Dr Kay Tye, from the Picower Institute for Learning and Memory at the Massachusetts Institute of Technology (MIT) in Cambridge, recently had a baby. Keeva is now 10 months old, and has been to the lab, on multiple trips around the world, and even gets a photo in Nature before her first birthday. In March 2013, Kay featured alongside other fantastic female scientists in the Nature article: From the frontline: 30 something science. At the time, Kay was 5 months pregnant, and was just beginning to dial down her work levels to prepare for her daughter. I caught up with her, just over a year later, to see whether her opinions on having a child whilst being a scientist had changed.
What response did you get from the article in Nature?
I got mixed responses from both ends of the spectrum. Some people really liked that I wasn’t afraid to admit I have other interests besides science, others were critical of the “one can have it all” attitude. Specifically, I was criticised for being “dismissive” of the amount of work parenthood entails. Some said that it would have been more appropriate to feature someone who already had children.
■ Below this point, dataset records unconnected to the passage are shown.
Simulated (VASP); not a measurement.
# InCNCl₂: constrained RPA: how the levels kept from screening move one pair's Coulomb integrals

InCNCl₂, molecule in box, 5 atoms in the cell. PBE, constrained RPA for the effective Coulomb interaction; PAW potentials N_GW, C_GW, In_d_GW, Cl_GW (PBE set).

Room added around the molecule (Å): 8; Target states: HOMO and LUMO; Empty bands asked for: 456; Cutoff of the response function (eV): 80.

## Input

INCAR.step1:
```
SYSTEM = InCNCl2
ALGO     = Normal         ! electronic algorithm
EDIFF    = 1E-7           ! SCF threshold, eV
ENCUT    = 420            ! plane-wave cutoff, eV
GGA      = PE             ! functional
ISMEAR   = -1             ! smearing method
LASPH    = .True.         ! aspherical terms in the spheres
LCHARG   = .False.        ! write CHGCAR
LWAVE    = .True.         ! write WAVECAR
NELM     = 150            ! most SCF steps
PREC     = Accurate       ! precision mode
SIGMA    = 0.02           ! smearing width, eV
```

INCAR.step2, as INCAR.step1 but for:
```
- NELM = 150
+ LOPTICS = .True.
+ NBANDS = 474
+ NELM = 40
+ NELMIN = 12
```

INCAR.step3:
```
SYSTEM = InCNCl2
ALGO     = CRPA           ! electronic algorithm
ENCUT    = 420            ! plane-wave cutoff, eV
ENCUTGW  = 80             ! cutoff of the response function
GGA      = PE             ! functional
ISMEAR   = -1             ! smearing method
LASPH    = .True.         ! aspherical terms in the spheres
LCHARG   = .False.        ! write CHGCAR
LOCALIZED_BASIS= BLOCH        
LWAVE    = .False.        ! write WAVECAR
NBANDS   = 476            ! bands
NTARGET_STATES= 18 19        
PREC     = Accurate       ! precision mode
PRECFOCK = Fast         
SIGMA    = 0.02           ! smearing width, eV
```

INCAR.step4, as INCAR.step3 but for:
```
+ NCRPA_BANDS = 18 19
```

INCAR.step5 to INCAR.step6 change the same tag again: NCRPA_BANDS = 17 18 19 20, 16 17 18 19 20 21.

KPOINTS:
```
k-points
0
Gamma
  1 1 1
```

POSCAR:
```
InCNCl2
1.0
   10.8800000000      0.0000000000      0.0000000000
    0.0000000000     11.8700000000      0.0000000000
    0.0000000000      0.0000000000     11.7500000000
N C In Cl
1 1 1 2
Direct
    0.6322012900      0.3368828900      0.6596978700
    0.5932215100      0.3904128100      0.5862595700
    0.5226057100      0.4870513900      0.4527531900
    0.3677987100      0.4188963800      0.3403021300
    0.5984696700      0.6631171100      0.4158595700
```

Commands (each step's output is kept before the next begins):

I have always wanted to be a mother, and have always looked up to women with successful careers and families, and never intended for my comments to come off as dismissive in any way. I always worried about if I would be able to make it work, and tried to focus on my mentors and role-models (including my mom, my PhD advisor, and other leaders in my field) who have had successful careers and happy families.
When I compare my situation to my mother’s, for example, she was a woman in science when 9 out of 10 scientists were men. She did such a good job that it wasn’t until I was an adult that I realized how pervasive these social biases were. Obviously, the biases still exist and I certainly did not mean to trivialise anyone’s struggles (or my own). I only meant to express my gratitude that I get to benefit from hard work that pioneering women like my mom (who has had her own lab for 35+ years) have already put in.
Why do you think there is this preconception that having a child whilst being an academic is particularly difficult?
Well, having a child whilst trying to excel in any career is extremely difficult.
It is unfortunate that the most sensitive phase of an academic career (postdoc and pre-tenure faculty) often overlap with a woman’s prime child-bearing years. But I don’t think of science as a job, I think of it is a lifestyle. It is a career that spans decades, and a year or two in the scope of a career with that type of longevity is probably not going to make or break you. A lot of very successful female scientists have kids, and while of course being pregnant and having an infant takes a lot out of you, there are many examples of people who have made it work.
However, it is tricky because often parents of young children may be graduate students, postdocs, or junior faculty – people who are at a stage of their career when they may not feel comfortable speaking up about their needs. However, this population is a huge part of the scientific community – and how can you get what you need if you don’t ask for it?
What reaction have you had from colleagues at MIT and outside, about having children and continuing to work in the lab?
Within MIT I have received nothing but support and positive energy. My colleagues at MIT have been wonderful; the faculty welcome my daughter Keeva, and the pack-n-play in my office, the chair, swing, clothes, etc. are all gifts from others at MIT.
Outside of MIT, comments have mostly been supportive, but of course there is the occasional inappropriate comment, and I try my best to dismiss it as such. Ultimately, my science should speak for itself, and I’m really excited about the progress of my research program.
Has your daily routine changed since the birth of your daughter?
Yes: It now takes 2 hours to get ready in the morning instead of 30 minutes. I definitely don’t have enough hours in the day, and always feel like I’m a little behind on work. I don’t work as late as I used to, and I don’t really have time for as much recreation – my daughter trumps all other priorities. I still meet with all of my trainees every week, have lab meetings, teach classes, write grants and papers. I just have to be more efficient.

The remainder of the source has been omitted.